JEAN WALLACE, 66, a screen actress who had feature parts in a dozen Hollywood productions and was married to two stars, Franchot Tone and Cornel Wilde, died of a gastrointestinal hemorrhage Wednesday at her home in Beverly Hills, Calif. Among Miss Wallace's films, most of which were made in the 1940s and 1950s, were You Can't Ration Love, Song of India, Maracaibo and Lancelot and Guinevere. Miss Wallace, born Jean Walasek in Chicago, was a fashion model in her teens. ERIK RHODES, 84, a character actor who twice shared the silver screen with Fred Astaire and Ginger Rogers, died Saturday in Oklahoma City. Mr. Rhodes played Italian characters in the Rogers-Astaire classics The Gay Divorcee, in 1934 and Top Hat in 1935.

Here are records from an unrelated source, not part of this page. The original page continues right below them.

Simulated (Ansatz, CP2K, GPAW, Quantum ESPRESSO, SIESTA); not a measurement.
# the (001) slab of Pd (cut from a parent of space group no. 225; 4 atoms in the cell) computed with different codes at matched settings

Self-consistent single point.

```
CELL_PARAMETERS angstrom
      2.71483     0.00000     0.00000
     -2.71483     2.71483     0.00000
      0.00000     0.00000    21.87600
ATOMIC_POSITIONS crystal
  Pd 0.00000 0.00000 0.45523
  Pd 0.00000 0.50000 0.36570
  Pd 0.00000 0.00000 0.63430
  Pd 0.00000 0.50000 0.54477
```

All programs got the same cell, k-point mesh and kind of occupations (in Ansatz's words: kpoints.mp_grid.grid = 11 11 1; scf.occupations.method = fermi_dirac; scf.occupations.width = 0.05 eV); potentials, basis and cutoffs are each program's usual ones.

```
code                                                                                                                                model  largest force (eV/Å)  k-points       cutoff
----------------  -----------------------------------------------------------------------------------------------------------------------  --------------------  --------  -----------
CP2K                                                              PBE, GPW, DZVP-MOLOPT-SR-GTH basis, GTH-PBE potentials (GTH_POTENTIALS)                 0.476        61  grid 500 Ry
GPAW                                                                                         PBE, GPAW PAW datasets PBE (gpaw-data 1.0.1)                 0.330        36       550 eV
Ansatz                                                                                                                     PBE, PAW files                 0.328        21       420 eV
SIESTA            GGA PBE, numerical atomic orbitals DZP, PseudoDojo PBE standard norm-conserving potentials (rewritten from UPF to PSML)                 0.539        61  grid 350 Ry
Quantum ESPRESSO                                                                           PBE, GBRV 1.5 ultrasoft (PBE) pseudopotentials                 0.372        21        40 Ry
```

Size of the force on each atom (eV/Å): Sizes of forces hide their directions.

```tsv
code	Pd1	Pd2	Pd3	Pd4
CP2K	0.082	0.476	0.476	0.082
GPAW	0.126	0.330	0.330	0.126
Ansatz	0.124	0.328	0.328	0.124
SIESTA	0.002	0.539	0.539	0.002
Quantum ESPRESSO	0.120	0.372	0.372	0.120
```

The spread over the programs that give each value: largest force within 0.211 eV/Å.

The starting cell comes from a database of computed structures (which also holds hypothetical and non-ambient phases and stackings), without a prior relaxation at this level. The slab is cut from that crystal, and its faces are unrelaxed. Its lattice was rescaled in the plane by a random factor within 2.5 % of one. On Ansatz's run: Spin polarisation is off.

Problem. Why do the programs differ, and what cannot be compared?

DR. JULIAN WOLFF, 85, a physician who led a Sherlock Holmes fan club, died Monday in New York City of blood poisoning. Dr. Wolff headed the Baker Street Irregulars, as the club was known, from 1960 to 1986, and edited its scholarly quarterly, the Baker Street Journal, from 1961 to 1977. The Irregulars take their name from a fictional band of street urchins who aided detective Holmes in novels and short stories written by Sir Arthur Conan Doyle.
VLADIMIR V. SHCHERBITSKY, 71, a conservative former Politburo member and chief of the Ukrainian Communist Party for 17 years, died Friday, the Tass news agency reported Saturday in Moscow. The conservative party chief, who ran the Ukraine and its 50-million people with an iron fist, was retired from the ruling Politburo on Sept. 20 in a shake-up orchestrated by President Mikhail Gorbachev. He was relieved of his Ukraine post a week later.
BRENDAN CORISH, 71, former leader of the Irish Labor Party and deputy prime minister from 1973 to 1977, died Saturday in Wexford, Ireland, his family said.